Vienna is growing especially in the outskirts

by time news

The conflict over the Lobau tunnel highlights the strong growth in Vienna’s suburbs. A fifth of all Viennese now live on the other side of the Danube. With a few exceptions, the strongly growing Grätzl are mainly on the outskirts of the capital, as shown by figures from the Vienna State Statistics and Statistics Austria evaluated by APA and OGM. This poses serious challenges for transport policy.

The number of inhabitants increased the most in 2020 in the Leopoldau (plus 15 percent), where a large housing project is being built on the site of the former gasworks, and in the district around the Laaerberg (14 percent). Aspern, Seestadt, Stammersdorf and Oberlaa and Unterlaa have also grown. Conversely, the districts in the city center have shrunk with a few exceptions, as the APA / OGM Graetzlananalyse shows: by more than four percent Altlerchenfeld in the 8th district, almost three percent by the Karmeliterviertel in the 2nd district. The trend was defied by St. Marx and the Arsenal in the 3rd district, as well as the Nordbahnviertel in Leopoldstadt.

“The population is reaching its limits, especially in the densely populated inner-city area,” says Johannes Klotz from OGM. In fact, the proportion of the ten inner districts (1st to 9th and 20th district) in the total population is slowly but steadily decreasing – from 28.4 percent in 2011 to only 26.9 percent this year. Since 2011, 32,000 additional Viennese have also joined the inner districts. In the same period, however, Favoriten alone increased its population by 34,000 and the two districts on the other side of the Danube grew by 72,000. Almost every fifth Viennese now lives in Floridsdorf and the Danube city (373,000 people).

However, public transport is much worse developed here. In a 2019 study, the Chamber of Labor calculated that although almost all residents in the inner districts can use public transport of the highest quality, in Floridsdorf it is only seven out of ten, in the Danube city only six out of ten and in Liesing only half. The proportion of motorists is correspondingly high there: if there are just under 350 cars for every 1,000 inhabitants in the inner districts, there are 400 on the other side of the Danube and 500 in Liesing.

This is a challenge for urban planning, emphasizes Vienna planning director Thomas Madreiter, because it could also shift the high proportion of public transport in total traffic (“modal split”). “If you are not careful, it can happen that you worsen the modal split for demographic reasons,” says Madreiter to the APA.
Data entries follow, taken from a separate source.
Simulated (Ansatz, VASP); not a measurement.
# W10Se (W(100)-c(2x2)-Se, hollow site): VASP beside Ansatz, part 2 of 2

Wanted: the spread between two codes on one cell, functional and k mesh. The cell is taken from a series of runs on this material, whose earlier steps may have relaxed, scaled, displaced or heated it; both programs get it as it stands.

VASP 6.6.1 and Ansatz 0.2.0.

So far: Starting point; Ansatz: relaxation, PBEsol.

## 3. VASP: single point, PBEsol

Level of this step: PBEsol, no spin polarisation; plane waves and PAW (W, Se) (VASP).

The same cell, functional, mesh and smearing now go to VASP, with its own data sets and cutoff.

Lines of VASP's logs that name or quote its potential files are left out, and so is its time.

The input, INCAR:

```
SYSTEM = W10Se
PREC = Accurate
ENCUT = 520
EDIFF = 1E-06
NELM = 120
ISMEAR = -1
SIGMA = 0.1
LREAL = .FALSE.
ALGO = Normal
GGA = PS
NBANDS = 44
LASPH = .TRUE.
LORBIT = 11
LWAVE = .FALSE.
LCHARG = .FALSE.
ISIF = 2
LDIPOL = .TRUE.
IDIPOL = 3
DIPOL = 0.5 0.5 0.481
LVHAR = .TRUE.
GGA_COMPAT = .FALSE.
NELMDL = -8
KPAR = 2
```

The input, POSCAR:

However, Madreiter does not see a reason to forego the Lobau tunnel. “We spend three times as much money on public transport as we do on road construction,” emphasizes the planning director, pointing out that a third tram connection between Floridsdorf and the Danube city will be created with line 27 by 2025. The S-Bahn will also be expanded. But in the eastern Danube city, 25,000 apartments for 60,000 people are planned: “To think that it would work without a street – sorry to say, but that’s nonsense.”

Madreiter also does not see soil protection as an argument against tunnel construction. Of course one could prevent the development in Vienna. But residential construction projects in the country would have consumed land many times over. “Anyone who is serious about soil protection has to campaign for a development in Vienna at central locations.”